Programs

Through a variety of programs and projects, WTSC delivers traffic related services to law enforcement agencies throughout the state. Agencies participating with WTSC include local, county, tribal, state and federal (to include military) law enforcement jurisdictions. Priorities include traffic law enforcement training, impaired driver detection and apprehension, speed enforcement, safety restraint use and aggressive driving prevention. Specific programs are targeted at needs identified through data and research, legislative action, surveys of law enforcement executives and emerging innovative projects.

Training: Contracted through the WA Criminal Justice Training Commission and includes speed enforcement/radar & laser, several levels of collision investigation, DUI detection and apprehension and grant acquisition. Training is provided at both CJTC campus and through regional training. A complete course listing may be found at: http://wa.gov/cjtc . Other training is made available for specialized needs at various locations. Specialized training is advertised statewide. Contact WTSC at 360-753-6197 for special needs.

WTSC has produced a number of short "Roll-Call" videos for law enforcement agencies on a variety of traffic related topics such as DUI laws, Road Rage, Drugs and Driving, Railroad Crossing Safety, Youth DUI Enforcement, Bicycle & Pedestrian Safety Enforcement and others. See the main page of this web site for ordering information. There is no cost to law enforcement agencies.
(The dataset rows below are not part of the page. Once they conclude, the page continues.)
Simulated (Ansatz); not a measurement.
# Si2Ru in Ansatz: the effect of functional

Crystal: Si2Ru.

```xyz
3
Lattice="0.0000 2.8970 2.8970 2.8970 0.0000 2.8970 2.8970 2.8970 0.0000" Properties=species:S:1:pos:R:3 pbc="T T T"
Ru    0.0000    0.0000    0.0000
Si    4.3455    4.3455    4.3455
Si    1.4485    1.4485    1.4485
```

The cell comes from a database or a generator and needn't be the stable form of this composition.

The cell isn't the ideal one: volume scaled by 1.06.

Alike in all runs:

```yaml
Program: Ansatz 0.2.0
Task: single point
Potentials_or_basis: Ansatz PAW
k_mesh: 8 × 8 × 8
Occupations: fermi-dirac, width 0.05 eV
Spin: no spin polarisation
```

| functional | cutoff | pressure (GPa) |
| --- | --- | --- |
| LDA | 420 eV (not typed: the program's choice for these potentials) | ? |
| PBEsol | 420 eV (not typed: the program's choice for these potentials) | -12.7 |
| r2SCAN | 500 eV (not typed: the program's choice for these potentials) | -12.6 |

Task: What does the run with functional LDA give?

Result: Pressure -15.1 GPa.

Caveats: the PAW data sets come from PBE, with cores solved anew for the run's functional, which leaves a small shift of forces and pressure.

DUI Prevention: In addition to DUI related training, Funding is made available to law enforcement agencies throughout the state for DUI Emphasis Patrols at times and locations identified as "high risk." Currently, 110 agencies participate in this on-going program. Funding applications are available in September.

DUI prevention among youth is addressed through a multi-agency project entitled "Reducing Underage Drinking." This is a community based project with a network of 13 communities working together to prevent underage drinking. Funding is provided for education, targeted enforcement, retail sales enforcement and training of law enforcement, community leaders and retail sales personnel.

A recent project initiated by the Seattle Police Dept. is testing the feasibility of using computer databases to track DUI offenders who fail to appear for court action. Offenders who fail to appear, will be tracked and arrest warrants served.

Safety Restraint Use: Law enforcement agencies are encouraged to promote the use of seat belt, child car seats and booster seats. See the WTSC seat belt section for further details.

School Zone Speed Enforcement: In 1996, the Washington State Legislature, concerned about the safety of school children, doubled the monetary penalty for speeding in school zones. Legislation provided for half of the fine amount to go to the WTSC to improve safety in school zones. Based on that additional funding, WTSC provided grant funding to law enforcement agencies to increase enforcement both through personnel and necessary equipment. Since the law's inception, the number of infractions (citations) has increased 10 times from pre-legislation levels. This continues to be an on-going WTSC project. It doesn't pay to speed in school zones!

Aggressive Driving/Road Rage: Frequently the terms "Aggressive Driving" and "Road Rage" are used interchangeably. Aggressive driving is "Driving in a manner likely to cause injury or property damage" and is frequently cited under the state's negligent or reckless driving statutes. Road Rage is "A criminal act instigated by a real or perceived traffic incident." Simply, one is bad driving; the other is a criminal act.

WTSC has provided funding for the Washington State Patrol Aggressive Driver Apprehension Team (ADAT). The ADAT team is equipped with completely unmarked enforcement vehicles in every section of the state for the purpose of detecting and apprehending aggressive drivers. Additional efforts include several statewide studies of the "aggressive driver" issue, educational material, speakers and videos to every high school in the state and an on-going research and intervention project targeted specifically at aggressive drivers.

Automated (Photo) Enforcement: In 2001, the Washington State Legislature directed WTSC to conduct a pilot study of automated enforcement in 5 locations throughout the state. Legislation provided for photo enforcement at red lights and for use in speed enforcement at schools, construction zones and railroad grade crossings. This project is on going with a report to the legislature available in January 2003.

CITIZEN INVOLVEMENT

While public involvement is limited in law enforcement activities, opportunities exist at the city and county level for participation in "citizen speed watch" programs and other community policing activity. Contact your local law enforcement agencies.

Law enforcement agencies have benefited greatly from citizen involvement in reporting traffic hazards, reckless and dangerous drivers using cell phone. Call 911 if you see hazards or dangerous drivers. Most 911 cell phone calls are routed to the Washington State Patrol dispatch centers who will, in turn, forward your call to the appropriate responding agency.